The world is full of all of these utterly unique shapes (humans) and, within specific workplaces or families, we are often forced to be in extremely close proximity with other shapes. Some of these shapes will appeal greatly to us and may become friends or acquaintances whilst other shapes we will generally attempt to avoid. The other type of shape, which is an altogether more sinister beast, is the shape that grinds against our edges and attempts to change OUR shape. So, why would anyone want to change our shape? It could be that it is convenient, from their perspective, for us to be weaker on a certain edge or bend for them so that they can achieve a goal. Alternatively, it may be that, by making us bend/weaken, they feel better about themselves.
It is important to note that people generally do not attempt to alter our shape too quickly or aggressively for they know that we would notice and, perhaps, fight back against such change. No, people who wish to change your shape for their betterment will do so slowly and cerebrally to the degree that we do not notice until much of the change has occurred.
This is the point at which people may often approach a hypnotherapist citing ‘low self-esteem’ as the presenting issue and, as some of the reasons for their low self-esteem are analysed, it becomes apparent that they have allowed their shape to be altered by people or by circumstance. It is important to stress the previous sentence: they have allowed their shape to be altered. If one is able to accept that they have allowed themselves to be whittled down we can, therefore, presume that, by changing their behaviour, they can return to their previous, natural shape. Hypnotherapists may have experienced many hypnosis sessions with people regarding restoring themselves to their natural shape and resisting people’s continued attempts to shape them.

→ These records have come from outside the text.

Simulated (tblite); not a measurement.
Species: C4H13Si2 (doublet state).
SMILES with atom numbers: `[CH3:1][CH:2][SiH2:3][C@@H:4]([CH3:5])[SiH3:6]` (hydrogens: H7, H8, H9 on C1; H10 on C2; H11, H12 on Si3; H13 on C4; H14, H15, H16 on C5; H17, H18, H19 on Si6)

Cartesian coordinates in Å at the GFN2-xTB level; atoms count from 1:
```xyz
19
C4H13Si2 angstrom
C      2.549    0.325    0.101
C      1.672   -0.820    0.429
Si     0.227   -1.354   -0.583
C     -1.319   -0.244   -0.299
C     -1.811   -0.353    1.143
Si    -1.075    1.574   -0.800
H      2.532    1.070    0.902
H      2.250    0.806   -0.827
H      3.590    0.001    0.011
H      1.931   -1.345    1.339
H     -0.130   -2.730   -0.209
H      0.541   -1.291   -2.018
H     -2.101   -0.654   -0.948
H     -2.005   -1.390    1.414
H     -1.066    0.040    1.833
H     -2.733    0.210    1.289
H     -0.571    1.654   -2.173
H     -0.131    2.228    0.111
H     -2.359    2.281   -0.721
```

Often it is convenient for those around you that you become an easily definable circle or square who responds to them in a predictable and convenient manner but you are not a circle nor a square but, instead, unique and quirky. Low self-esteem is so often caused by having to act as something other than you are, but there is good news: our natural shape will always rejuvenate itself if we allow and encourage it to do so and, hypnotherapy is an excellent method of accelerating that process.